Well, I think it's really valuable to get outside our bubble and talk to people we wouldn't otherwise talk to.
It was really enlightening for me to talk to Eric, even if he initially balked at that — he wanted to charge me money for our interviews and for pictures.
But eventually we had extended conversations on Facebook Messenger, and I really came to understand him.
It's very easy, you know, if you're a college professor like I am, to sort of live in a bubble. And it's valuable to get outside that bubble and talk to lots of different kinds of people and do it at length.
I think fact-checkers should do that. I think fact-checking shouldn't just be checking claims. I think it should involve all sorts of journalism, including talking to the people who spread falsehoods and believe falsehoods.
You dedicate a chapter to Mike Pence, who was enough of a neighborly acquaintance that you hosted his farewell party when he left DC after getting elected Governor of Indiana. The way I read the chapter, you seem less willing to empathize with his attitude to political lying than with Barber's.
Yes, definitely.
What happened with Mike was he had many opportunities to stand up to Donald Trump and show he cared about all the lies and show some backbone.

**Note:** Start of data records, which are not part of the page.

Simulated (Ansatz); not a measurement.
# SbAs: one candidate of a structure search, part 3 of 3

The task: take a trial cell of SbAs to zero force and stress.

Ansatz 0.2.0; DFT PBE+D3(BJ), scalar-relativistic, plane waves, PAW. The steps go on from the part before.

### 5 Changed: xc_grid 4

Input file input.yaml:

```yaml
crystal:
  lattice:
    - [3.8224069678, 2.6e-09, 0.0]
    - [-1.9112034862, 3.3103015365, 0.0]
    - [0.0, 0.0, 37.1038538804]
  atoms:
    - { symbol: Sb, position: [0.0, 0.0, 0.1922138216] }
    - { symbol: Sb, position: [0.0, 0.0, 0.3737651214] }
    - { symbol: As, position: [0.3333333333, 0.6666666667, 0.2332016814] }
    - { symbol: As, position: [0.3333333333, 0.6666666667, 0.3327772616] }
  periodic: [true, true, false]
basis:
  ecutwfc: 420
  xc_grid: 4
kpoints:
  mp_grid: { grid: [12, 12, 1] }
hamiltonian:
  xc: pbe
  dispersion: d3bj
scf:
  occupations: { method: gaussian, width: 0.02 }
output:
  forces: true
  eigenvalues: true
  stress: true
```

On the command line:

As vice president he really had independence from Trump and could have, you know, been a one term vice president and said I'm not going to allow this. Instead he sacrificed that opportunity for his own ambition.
Even when he did the right thing in certifying Biden's election, he wouldn't stand up against Trump's lies. He never did in any forceful way. And within a couple of months he authored a op-ed that paid lip service to the election lies for the Heritage Foundation.
He then had the chutzpah to market, when he was running for president, some T-shirts and hats that used the Trump quote, “you're too honest, Mike.” He was trying to portray himself as the ‘too honest’ candidate, and I thought that was ridiculous because he had not stood up to Trump.
So, yes, I was very disappointed in him. He was the most prominent person who could have stood up to Trump, and he didn't.
Your book also covers the story of Nina Jankowicz, who was appointed to a relatively humdrum coordination role at DHS but recast as a “Ministry of Truth” by hyperpartisan media and politicians able to exploit a lousy rollout.
I think every intervention by government in this space should be looked at carefully, but what happened to Nina was different, right? There were vicious personal attacks and threats directed to her that weren’t political disagreement; they were pure hate.
The book contains stories of people who are affected by lies or who chose to lie, and I think that's one of the things I found most interesting when writing it. It's not an academic book — it's a story about how and why politicians lie and what the effects are.
So, in Nina's case, it began because she was heading an organization called the Disinformation Governance Board that was given one of the worst names ever by a government agency and one of the worst communications strategies by the Department of Homeland Security, which then stood by clueless when the agency and Nina began to get attacked ruthlessly by the Republicans with this endless series of lies.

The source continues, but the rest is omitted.